The district court's adoption of a false premise — i.e., that the automobile exception centers on a vehicle's ability to "mov[e] on its own" — led it to place undue emphasis on the fact that the trailer was disconnected from a cab at the time of the search. However, the trailer remained inherently mobile as a result of its own wheels and the fact that it could have been connected to any cab and driven away. For similar reasons, we are unpersuaded by the district court's reference to the position of the trailer's "legs." These legs served only as a temporary stabilization mechanism. They could be retracted and a cab could be attached to the trailer. As such, the fact that the trailer was "detached from a . . . cab with its legs dropped," Navas, 640 F.Supp.2d at 267, did not eliminate its inherent mobility.
Moreover, contrary to defendant Morel's assertion, a trailer "with its legs dropped," id., is quite unlike a motor home with its wheels "elevated on blocks," Carney, 471 U.S. at 394 n. 3, 105 S.Ct. 2066. Trailers are routinely parked, legs dropped, with the expectation of promptly returning them to the road as soon as they have been loaded or a cab becomes available to haul them. The dropping of the legs in no way suggests that the trailer will not promptly return to service on the highways. In contrast, the raising of a motor home onto blocks is a more elaborate process, less easily undone, which might "objectively indicate[] that [the motor home] is being used as a residence" rather than a vehicle. Id. The position of a trailer's legs conveys no such impression. There is no question that the trailer in this case was being used as a vehicle and not a residence.

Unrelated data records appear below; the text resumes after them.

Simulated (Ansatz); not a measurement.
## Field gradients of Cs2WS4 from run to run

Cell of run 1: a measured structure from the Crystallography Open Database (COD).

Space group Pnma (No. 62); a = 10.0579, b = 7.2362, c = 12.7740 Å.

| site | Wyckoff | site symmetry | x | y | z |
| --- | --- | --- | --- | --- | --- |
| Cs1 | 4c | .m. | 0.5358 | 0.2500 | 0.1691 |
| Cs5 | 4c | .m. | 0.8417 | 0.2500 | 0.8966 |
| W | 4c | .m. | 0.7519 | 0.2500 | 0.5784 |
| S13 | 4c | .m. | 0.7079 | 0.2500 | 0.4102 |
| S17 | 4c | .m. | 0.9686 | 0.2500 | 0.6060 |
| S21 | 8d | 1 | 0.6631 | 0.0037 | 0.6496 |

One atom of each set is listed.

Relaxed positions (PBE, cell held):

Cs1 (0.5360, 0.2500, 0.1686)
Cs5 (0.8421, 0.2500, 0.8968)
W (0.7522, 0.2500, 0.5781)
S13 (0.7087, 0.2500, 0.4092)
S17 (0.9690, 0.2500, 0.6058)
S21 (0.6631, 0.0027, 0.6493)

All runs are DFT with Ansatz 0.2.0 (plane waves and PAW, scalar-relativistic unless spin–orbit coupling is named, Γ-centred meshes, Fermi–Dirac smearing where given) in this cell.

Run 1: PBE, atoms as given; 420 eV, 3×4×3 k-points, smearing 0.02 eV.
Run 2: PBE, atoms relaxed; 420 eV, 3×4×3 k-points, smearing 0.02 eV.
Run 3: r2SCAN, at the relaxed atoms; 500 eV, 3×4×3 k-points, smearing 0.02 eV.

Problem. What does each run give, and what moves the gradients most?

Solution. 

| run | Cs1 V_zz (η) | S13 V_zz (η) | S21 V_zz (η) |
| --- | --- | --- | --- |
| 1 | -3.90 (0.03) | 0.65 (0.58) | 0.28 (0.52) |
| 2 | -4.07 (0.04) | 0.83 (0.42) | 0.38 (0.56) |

Finally, the district court also erred by relying on the location of the defendants and the agents at the time of the search. "Even where there is little practical likelihood that the vehicle will be driven away, the [automobile] exception applies . . . when that possibility exists" because of the vehicle's inherent mobility. Howard, 489 F.3d at 493. The district court concluded that this standard was not satisfied, reasoning that it was "hard to imagine a scenario where the [trailer] could have been hooked up to a cab" because "[d]efendants were under arrest, and more than a dozen government agents surrounded the warehouse." Navas, 640 F.Supp.2d at 268. As in Howard, the district court appears to have erroneously regarded "the actual ability of a driver or passenger to flee immediately in the [vehicle], or the likelihood of him . . . doing so, as a requirement for the application of the automobile exception." 489 F.3d at 493. Although the arrestees were detained and the warehouse was secured by the agents, these facts had no bearing on the inherent mobility of the trailer itself.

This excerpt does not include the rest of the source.